By Nathaniel Zacchaeus, Abuja

The Senate Leader, Opeyemi Bamidele, has opposed key opposition parties in the country for labelling the National Assembly a rubber-stamp parliament without any justification or proof.

Bamidele, currently representing Ekiti Central, clarified this in a statement by his media directorate yesterday in Abuja.

He said if the National Assembly was a rubber stamp, it could not have held over 39 meetings with the executive arm to trash out all grey areas in the Tax Reform Bills 2024 before they were eventually passed.

The statement enumerated the diverse interventions that the National Assembly had taken in the overriding public interest.

According to the statement, at its inauguration on June 13 2023, the National Assembly had embraced strategic engagement and partnership to address thorny national issues in the pursuit of the country’s vital and peripheral interests.

It read, “Despite its non-adversarial approach to the legislative business, the parliament has been under sustained public criticism, with leading opposition parties, especially the Peoples Democracy Party, Labour Party, and New Nigeria Peoples Party, describing it as a rubber-stamp legislative institution.

“Amid the public criticisms, Bamidele differed with the opposition parties that the National Assembly was still a rubber stamp to the executive, noting that the claim had no justification.”

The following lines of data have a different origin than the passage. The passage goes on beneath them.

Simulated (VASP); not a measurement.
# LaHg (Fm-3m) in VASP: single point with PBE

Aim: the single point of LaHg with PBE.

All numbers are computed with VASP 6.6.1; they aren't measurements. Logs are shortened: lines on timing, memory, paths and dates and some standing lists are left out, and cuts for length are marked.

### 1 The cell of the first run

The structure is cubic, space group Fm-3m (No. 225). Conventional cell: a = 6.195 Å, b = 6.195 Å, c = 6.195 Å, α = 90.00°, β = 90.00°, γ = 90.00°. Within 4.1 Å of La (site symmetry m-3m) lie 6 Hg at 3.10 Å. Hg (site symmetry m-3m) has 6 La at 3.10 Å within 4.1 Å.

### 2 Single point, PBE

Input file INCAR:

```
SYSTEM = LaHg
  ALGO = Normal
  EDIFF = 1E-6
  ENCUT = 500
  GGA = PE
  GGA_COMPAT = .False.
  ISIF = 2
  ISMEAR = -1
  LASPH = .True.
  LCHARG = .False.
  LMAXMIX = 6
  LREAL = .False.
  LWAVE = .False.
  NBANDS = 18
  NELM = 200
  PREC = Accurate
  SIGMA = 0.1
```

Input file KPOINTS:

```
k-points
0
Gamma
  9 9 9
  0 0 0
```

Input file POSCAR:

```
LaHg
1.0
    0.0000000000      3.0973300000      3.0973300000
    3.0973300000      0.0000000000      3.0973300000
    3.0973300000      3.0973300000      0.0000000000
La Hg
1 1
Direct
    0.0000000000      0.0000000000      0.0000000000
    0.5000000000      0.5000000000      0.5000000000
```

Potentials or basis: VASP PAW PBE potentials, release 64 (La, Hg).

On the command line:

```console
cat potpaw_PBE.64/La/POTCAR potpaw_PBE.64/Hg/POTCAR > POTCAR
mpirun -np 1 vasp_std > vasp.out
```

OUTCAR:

Bamidele first cited the case of the Tax Reform Bills, 2024, which he said were initiated in November 2024 but finally passed through legislative scrutiny six months after they were laid before the National Assembly.

He said, “If we are a rubber-stamp parliamentary institution as most opposition political parties have claimed, the bills would have been passed within one week or two weeks after they were laid before us.

“In passing the bills, both executive and legislative arms held over 39 engagements to trash grey areas in the Tax Reform Bills, 2024 before both chambers of the National Assembly eventually passed the bills.

“During this period, the engagements involved diverse interests and stakeholders across the federation.

“The tax reform bills could have been rushed within one or two weeks. But it took us six months to secure input from all critical stakeholders – civil society organisations, professional bodies, religious leaders and leaders of thought.

“The process includes all behind-the-scenes efforts, closed-door meetings and subtle disagreements between the legislature and the executive before their passage. We also organised public hearings just to accommodate inputs from diverse interests.

“We extended our engagements to all captains of industries to enable us to pass the tax reform bills that will stand the test of time, meet the needs of our people, and ensure the overriding public interest in exercising our constitutional mandates.

“At the end of it, we found a way of resolving all issues around the tax reform bills in the overriding public interest.

“The people do not know all our efforts and sacrifices to ensure the effective delivery of public goods. They were only eager to label us a rubber stamp when the bills came from the executive.”

Rather than grandstanding on the floors, Bamidele explained that the National Assembly invited the Executive to thrash out grey areas in the bills at different times.

He also cited the case of the 2025 Appropriation Act, which, according to him, was laid before the joint session of the National Assembly on Wednesday, December 18 2024, but passed on February 13, 2025.

He explained that if the National Assembly was a rubber stamp, it could have hastened the passage of the 2025 Appropriation Bills by the end of the 2024 fiscal year to sustain the January to December budget cycle, which had recently become the country’s practice.

“We did not give the budget back to the executive until February 2025. We did a lot of due diligence. Every committee of the National Assembly duly engaged heads of agencies to scrutinise the budget in the overriding public interest properly.

“We are working in the interest of the people. We are always considering the need to ensure good governance in all our undertakings and use legislative frameworks to promote good governance in the federation,” Bamidele explained.